But if we center down, as the old phrase goes, and live in that holy Silence which is dearer than life, and take our life program into the silent places of the heart, with complete openness, ready to do, ready to renounce according to His leading, then many of the things we are doing lose their vitality for us. I should like to testify to this, as a personal experience, graciously given. There is a reevaluation of much that we do or try to do, which is done for us, and we know what to do and what to let alone.
Let me talk very intimately and very earnestly with you about Him who is dearer than life. Do you really want to live your lives, every moment of your lives, in His Presence? Do you long for Him, crave Him? Do you love His Presence? Does every drop of blood in your body love Him? Does every breath you draw breathe a prayer, a praise to Him? Do you sing and dance within yourselves, as you glory in His love? Have you set yourselves to be His, and only His, walking every moment in holy obedience?
I know I'm talking like an old-time evangelist. But I can't help that, nor dare I restrain myself and get prim and conventional. We have too long been prim and restrained. The fires of the love of God, of our love toward God, and of His love toward us, are very hot. "Thou shalt love the Lord thy God with all thy heart and soul and mind and strength."
Do we really do it? Is love steadfastly directed toward God, in our minds, all day long? Do we intersperse our work with gentle prayers and praises to Him? Do we live in the steady peace of God, a peace down at the very depths of our souls, where all strain is gone and God is already victor over the world, already victor over our weaknesses?

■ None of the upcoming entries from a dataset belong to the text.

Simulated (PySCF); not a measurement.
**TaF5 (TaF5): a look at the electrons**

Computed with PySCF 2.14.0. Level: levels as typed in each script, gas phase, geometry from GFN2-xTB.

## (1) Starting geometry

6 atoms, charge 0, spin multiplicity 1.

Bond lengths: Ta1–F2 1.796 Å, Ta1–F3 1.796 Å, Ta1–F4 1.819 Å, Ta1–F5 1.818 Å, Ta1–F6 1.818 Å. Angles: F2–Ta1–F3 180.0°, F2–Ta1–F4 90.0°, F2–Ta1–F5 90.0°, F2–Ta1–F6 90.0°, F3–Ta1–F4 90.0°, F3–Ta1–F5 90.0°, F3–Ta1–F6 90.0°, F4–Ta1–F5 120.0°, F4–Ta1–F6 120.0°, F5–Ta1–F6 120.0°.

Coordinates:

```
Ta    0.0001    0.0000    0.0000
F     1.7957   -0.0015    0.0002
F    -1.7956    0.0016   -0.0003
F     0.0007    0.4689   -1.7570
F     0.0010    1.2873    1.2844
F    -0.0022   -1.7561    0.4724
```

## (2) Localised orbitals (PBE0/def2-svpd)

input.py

This life, this abiding, enduring peace that never fails, this serene power and unhurried conquest, inward conquest over ourselves, outward conquest over the world, is meant to be ours. It is a life that is freed from strain and anxiety and hurry, for something of the Cosmic Patience of God becomes ours. Are our lives unshakable, because we are clear down on bed rock, rooted and grounded in the love of God? This is the first and the great commandment.
Do you want to live in such an amazing divine Presence that life is transformed and transfigured and transmuted into peace and power and glory and miracle? If you do, then you can. But if you say you haven't the time to go down into the recreating silences, I can only say to you, "Then you don't really want to, you don't yet love God above all else in the world, with all your heart and soul and mind and strength." For, except for spells of sickness in the family and when the children are small, when terrific pressure comes upon us, we find time for what we really want to do.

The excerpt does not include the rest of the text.